When I think about all that has happened in the world of wine and food in Italy and the rest of the world my head spins. Everything has changed. Much of this was due to with the economy. The crisis in the West, the tumulus growth in China, India and Brazil. Italy has remained behind because of its damn vice of being unable to look beyond its own borders, even if there are some legitimate, emblematic exceptions. Many wine producers are a little unprepared, having entered the sector on the wave of their enthusiasm, at times a little naïve, and now find themselves on the sidelines as it gets harder and harder to stay on the market. Initially it was easy to sell everything and with a good return.

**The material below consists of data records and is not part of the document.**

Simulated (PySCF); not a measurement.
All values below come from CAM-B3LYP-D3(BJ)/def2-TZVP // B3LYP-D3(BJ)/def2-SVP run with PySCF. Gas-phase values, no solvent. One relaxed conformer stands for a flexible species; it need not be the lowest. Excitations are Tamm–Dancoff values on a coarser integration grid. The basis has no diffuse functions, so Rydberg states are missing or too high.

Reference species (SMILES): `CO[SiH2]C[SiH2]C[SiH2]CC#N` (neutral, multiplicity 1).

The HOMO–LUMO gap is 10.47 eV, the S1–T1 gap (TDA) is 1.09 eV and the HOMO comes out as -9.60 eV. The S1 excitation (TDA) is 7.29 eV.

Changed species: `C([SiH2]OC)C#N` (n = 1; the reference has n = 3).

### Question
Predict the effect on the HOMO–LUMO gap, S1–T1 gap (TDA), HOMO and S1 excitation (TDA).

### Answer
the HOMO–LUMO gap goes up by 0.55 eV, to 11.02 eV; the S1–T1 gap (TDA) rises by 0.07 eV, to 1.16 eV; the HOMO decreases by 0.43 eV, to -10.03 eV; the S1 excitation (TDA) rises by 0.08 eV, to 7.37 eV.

Today it's a different story, organization and expertise are needed. It is no longer enough for a wine to be good nor to win a prize or some other recognition, and saying this is someone who has probably assigned more prizes than anyone else in Italy. It is almost more important to have figured out how to sell the wine even before a single bottle comes out of the winery. Not doing this means it will be harder to sell to a buyer who can pick and chose from a vast supply, sometimes dictating prices, conditions and terms and schedules of payment. And what was created with enthusiasm, hope and great expectations risks becoming a bottomless pit into which a lifetime of savings can disappear. Many Italian wineries today are struggling, banks have either cut off or drastically reduced credit. And this at a time when it would be best to go on the counter offensive, conquer new markets, even small ones, by investing something, that something that has dramatically disappeared. The latest bad news is that starting next October VAT on wine will rise from 21% to 23%, something that at another time would not be a big problem. Now it risks coming down like a sledgehammer on budgets and on sales because, obviously, it will hike up retail prices for customer well over 2%. For sure the increase was necessary and not limited to the wine sector. A crisis exists for everyone everywhere. However, some sectors are more fragile than others. And the risk that one will throw out the baby with the bath water is more evident and real than ever.

In a few days in Verona Italy's most important wine trade fair, Vinitaly, will open, an event that is also a 'first day of school' for the world of wine. There are some signs of a recovery, more on an international level than an Italian one. This could represent and opportunity to expand in China. There is an American saying that 'it can't rain all the time'. But a change in mentality is needed to help the skies clear. Preparation is needed to present a product at the fair, and this without the illusion that a Chinese or Ukrainian importer will show up ready to buy up everything at top dollar. It could always happened, for sure, but the odds of this are the same as winning the lottery.